Analyze Your Debt with the Cash Flow Index

by Jun 4, 2020Debt

How can you tell if each one of your debts is considered good debt or bad debt?

Intuitively, we know that credit card debt is bad.

We know that buying a couch on credit is bad.

But how about a mortgage? Car loans? Student debt?

Rather than relying on intuition, let’s look at an objective way to decide. Depending on the author, this concept is called the Cash Flow Index (CFI) or Liability Efficiency Ratio (LER).

This number is the result of a simple equation that helps you decide which loan should be paid off first because it hurts your cash flow the most.

Ready to play?

Step 1: Gather the last statement for each one of your loans.

This works for personal debt, including mortgage, car loan(s) and credit card balances.

And of course it works for professional debt, including student loans, practice loans, equipment loans, and a line of credit.

Step 2: The equation is simple:

Divide the total balance of the loan by the minimum payment. 

So total balance / minimum payment = Cash Flow Index or Liability Efficiency Ratio for that loan.

Step 3: See where your result falls along the scale.



– A cash flow index that falls under 50 is considered to be in the danger zone. This means it is a very inefficient loan and should be paid off ASAP.

– An index between 50 and 100 is considered to be in the caution zone. The urgency of repaying that loan falls somewhere in the middle of the bunch.

– An index over 100 is considered to be in the happy zone, meaning it is a very efficient loan and its repayment is a low priority. 

Let’s take a few examples.

  • Say you have a $150,000 mortgage with a monthly payment of $800. The cash flow index for that loan is 150,000/800 = 188.
  • Then you have a car loan for $20,000 and your monthly payment is $500. Based on our equation, $20,000 / $500 = 40.
  • How about a small student loan for $60,000 with a monthly payment of $800? The math says that $60,000 / $800 = 75.

What does this all mean?

Now you can see that the car loan (cash flow index of 40) is under 50, which means it’s a poorly efficient loan and it should be paid off ASAP.

Your student loan has a cash flow index of 75, which falls in the mid-efficient zone, so that loan is not super efficient, but it’s also not the worst possible debt.

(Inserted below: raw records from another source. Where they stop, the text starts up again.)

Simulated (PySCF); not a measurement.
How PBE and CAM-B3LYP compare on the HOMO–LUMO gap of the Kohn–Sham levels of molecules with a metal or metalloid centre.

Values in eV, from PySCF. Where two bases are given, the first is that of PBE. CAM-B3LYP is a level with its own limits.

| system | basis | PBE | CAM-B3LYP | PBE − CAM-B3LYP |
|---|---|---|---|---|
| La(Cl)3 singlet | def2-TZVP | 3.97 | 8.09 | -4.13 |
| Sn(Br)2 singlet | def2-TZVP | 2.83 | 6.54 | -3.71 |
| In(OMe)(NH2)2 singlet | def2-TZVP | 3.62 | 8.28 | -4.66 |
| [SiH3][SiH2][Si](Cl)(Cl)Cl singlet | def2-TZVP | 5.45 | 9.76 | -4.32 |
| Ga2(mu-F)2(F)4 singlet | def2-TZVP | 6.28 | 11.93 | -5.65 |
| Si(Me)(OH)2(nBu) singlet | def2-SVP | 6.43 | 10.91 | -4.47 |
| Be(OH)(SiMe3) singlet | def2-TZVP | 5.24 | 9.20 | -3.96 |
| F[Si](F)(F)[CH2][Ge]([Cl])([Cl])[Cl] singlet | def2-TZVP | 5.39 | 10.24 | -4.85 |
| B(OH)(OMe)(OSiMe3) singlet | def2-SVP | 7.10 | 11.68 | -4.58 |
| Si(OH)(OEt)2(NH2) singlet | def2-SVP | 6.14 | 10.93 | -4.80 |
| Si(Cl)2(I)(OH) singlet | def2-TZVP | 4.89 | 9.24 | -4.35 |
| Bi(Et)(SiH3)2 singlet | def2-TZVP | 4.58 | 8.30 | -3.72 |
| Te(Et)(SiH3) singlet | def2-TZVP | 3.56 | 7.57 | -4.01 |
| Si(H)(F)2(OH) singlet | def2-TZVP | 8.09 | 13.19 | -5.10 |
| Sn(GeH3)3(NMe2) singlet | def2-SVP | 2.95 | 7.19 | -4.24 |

Your mortgage has a cash flow index of 188, which makes it a very efficient loan. Not even taking the tax benefits into consideration, this is the loan you can consider keeping (and not paying early).

You will notice that nowhere in this discussion did we mention the interest rate for each loan. This is the fascinating point about the Cash Flow Index: the interest rate is irrelevant – even though many novice investors focus only on that.

Sophisticated investors focus on the efficiency of their loans.

They avoid bad debt and prefer good debt.

Now you can be part of the sophisticated crowd.